November 8, 2018
Three Things Ukraine Must Do Now If It Wants Clean Elections Next Year
By Brian Mefford
On September 20, the parliament replaced all 13 CEC members who were serving on expired terms. In a swift decision—too swift in the opinion of the opposition—the Rada expanded the membership of the CEC from 15 to 17. Parliament appointed fourteen presidential nominees, two members were carried over from the old CEC, and one seat was left vacant. Rada Speaker Andriy Parubiy and BPP representative Iryna Lutsenko both promised that a nominee from the Opposition Bloc will soon join. Thus, all parliamentary factions will be represented on the renewed CEC.
This move can’t come soon enough. The country will hold its presidential election in March and parliamentary polls in October.
Now the CEC has three big tasks. First, the CEC must initiate a modernization of its own structures and secretariat and a change of culture toward providing service. The new CEC needs to rebuild the trust that was lost during the Yanukovych era. The old CEC hardly did any public reporting or interacted with the public. Civil society has long criticized this and called on the CEC to establish an expert council that would provide a platform for structured exchanges with academia and civil society. Moreover, domestic and international election observers, including ODIHR, have called for greater transparency in the CEC’s decision-making processes. Importantly, none of these reforms requires any change of law. It is merely a matter of clear and visionary leadership, and a commitment to a change of culture and determination in its implementation throughout the institution.

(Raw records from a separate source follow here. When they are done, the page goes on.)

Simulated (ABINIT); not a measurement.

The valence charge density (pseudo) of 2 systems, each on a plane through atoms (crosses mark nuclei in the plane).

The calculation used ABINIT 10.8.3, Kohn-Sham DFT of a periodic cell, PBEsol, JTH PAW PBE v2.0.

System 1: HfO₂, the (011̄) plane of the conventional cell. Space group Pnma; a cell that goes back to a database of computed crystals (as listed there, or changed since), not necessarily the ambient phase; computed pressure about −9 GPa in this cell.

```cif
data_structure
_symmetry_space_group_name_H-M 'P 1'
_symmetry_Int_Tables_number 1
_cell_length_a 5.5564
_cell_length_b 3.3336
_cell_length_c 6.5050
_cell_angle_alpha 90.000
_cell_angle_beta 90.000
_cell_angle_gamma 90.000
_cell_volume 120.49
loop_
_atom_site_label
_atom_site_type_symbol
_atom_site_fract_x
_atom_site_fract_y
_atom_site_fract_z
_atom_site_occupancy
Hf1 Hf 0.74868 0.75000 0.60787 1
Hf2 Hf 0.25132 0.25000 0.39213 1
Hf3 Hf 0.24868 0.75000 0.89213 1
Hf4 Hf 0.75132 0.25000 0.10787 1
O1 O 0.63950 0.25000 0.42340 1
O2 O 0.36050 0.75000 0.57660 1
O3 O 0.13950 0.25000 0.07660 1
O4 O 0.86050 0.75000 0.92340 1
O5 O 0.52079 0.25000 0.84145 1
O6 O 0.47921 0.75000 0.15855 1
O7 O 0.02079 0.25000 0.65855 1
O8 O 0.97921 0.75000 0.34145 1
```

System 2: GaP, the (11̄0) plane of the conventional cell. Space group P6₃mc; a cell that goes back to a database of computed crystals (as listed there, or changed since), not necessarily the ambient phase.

Second, the CEC doesn’t have structures below the central level, and for a large country like Ukraine, this is a problem. Regional offices of the CEC secretariat were envisaged in the 2004 law on the CEC but have never been rolled out. If implemented, regional offices would give the CEC an opportunity to closely monitor the situation in the field, for instance when investigating complaints. Vote buying and the reported misuse of administrative resources at the local level are worrying trends in past elections and concerns for future ones. It should be the ambition of the new CEC in joint efforts with law enforcement to combat rampant electoral injustice and impose effective and dissuasive sanctions for electoral violations. Ideally, all persons serving on election commissions should be trained and certified. This could also be a task for the future regional offices of the CEC. Apart from lifting the additional workload from the Commission’s Secretariat and individual members, it is also a matter of ensuring greater independence of local state and executive structures.
Third, the CEC should continue to boost cybersecurity. Considering the real threats from Russia’s hybrid warfare in Ukraine’s east and its history of cyberattacks including against the commission’s IT-system Vybory in the 2014 elections, the CEC cannot afford to take any risks. It must immediately strengthen cybersecurity and ensure it has the necessary technical and human resources to withstand future threats. Such acts are aimed at destabilizing the situation in the country, and the CEC needs to be in the forefront of that battle. The CEC should be ready to ask parliament and the government if they need more support to bolster the institution’s IT systems and the voter register database against cyberattacks.
Since most of the CEC members are new to elections, they will need qualified guidance to take them through the first difficult months of transition. It is important that the CEC adopts a clear and robust strategy for its work and the incoming leadership gets the immediate and long-term priorities right. The international community expects to see a CEC that takes decisions collegially and lives up to the principles of impartiality, transparency, and professionalism.
In a recent statement, the international community, led by the G7 ambassadors and the EU, welcomed the renewed CEC and pledged strong support. Similar friendly statements were made by civil society organizations. The CEC should seize the opportunity and work closely with international and national stakeholders and be ambitious. Nothing less than Ukraine’s future depends on it.
Brian Mefford is a senior nonresident fellow at the Atlantic Council’s Eurasia Center and managing director of Wooden Horse Strategies, LLC, a communications, governmental relations, and risk analysis firm based in Kyiv, Ukraine.